While most of gas hydrate deposits is found clearly on seismic sections as cross-bedding events of the Bottom Simulating Reflector (BSR), the detailed structure of gas hydrate concentrated zones is not well estimated. We focus on marine controlled-source electromagnetic (CSEM) exploration considered as a technique in practice for the exploration of hydrocarbon reservoirs including resistive gas hydrate.
Recently, transforming the Maxwell equation from the diffusive domain to the fictitious wave domain has been developed to reduce computational time (Mittet, 2010). Although the diffusive Maxwell equations require a large number of time steps in finite-difference time-domain (FDTD) method to satisfy the stability condition, the number of iterations could be greatly reduced in the fictitious wave domain. However, the characteristic of the propagation in the fictitious wave domain has not been well exploited, and has potential for a new imaging technology of subsurface structures. In this study, we suggest a new data analysis approach to transform the data from the diffusive domain to the fictitious wave domain. Since the application of the transformation has a potential for improving the response of gas hydrate in the subsurface, we conduct some numerical experiments and discuss the applicability of our approach to the gas hydrate detection and evaluation.

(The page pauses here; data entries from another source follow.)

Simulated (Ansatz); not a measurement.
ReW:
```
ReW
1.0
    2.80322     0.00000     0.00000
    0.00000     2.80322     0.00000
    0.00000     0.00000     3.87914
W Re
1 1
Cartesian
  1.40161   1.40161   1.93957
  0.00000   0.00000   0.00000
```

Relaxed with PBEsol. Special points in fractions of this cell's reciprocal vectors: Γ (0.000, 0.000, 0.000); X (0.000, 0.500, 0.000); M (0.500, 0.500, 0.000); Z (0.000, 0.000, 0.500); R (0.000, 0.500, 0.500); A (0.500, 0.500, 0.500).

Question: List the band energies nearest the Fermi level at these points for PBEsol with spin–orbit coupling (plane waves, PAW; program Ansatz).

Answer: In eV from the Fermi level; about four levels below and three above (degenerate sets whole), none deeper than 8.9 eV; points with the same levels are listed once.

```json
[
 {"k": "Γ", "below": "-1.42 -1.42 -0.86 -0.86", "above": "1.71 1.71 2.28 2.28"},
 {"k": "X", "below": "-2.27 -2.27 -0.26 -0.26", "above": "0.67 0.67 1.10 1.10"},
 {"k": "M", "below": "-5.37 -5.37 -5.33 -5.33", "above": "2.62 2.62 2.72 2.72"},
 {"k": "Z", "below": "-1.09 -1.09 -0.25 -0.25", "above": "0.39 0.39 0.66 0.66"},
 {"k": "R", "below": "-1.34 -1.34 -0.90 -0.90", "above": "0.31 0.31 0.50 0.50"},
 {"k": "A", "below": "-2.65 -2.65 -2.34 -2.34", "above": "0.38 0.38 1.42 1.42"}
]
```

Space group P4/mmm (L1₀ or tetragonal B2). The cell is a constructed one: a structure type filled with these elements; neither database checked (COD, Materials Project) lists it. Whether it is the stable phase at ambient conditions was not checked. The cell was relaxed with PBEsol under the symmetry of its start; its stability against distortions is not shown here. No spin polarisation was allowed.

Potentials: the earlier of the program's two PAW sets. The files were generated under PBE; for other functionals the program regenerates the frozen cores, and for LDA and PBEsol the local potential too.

We assumed a 3D resistivity model as a sub-seafloor structure including anisotropic resistive gas hydrate for simulating the inline CSEM exploration. By employing the singular value decomposition (SVD) method, we transformed the received data from the diffusive domain to the fictitious wave domain. Since the stability and accuracy of the transformation depend on the threshold of singular value, we adopt the appropriate value with considering the noise floor. Finally, our results indicate that the separated gas hydrate response becomes about twice as much than the case in diffusive domain.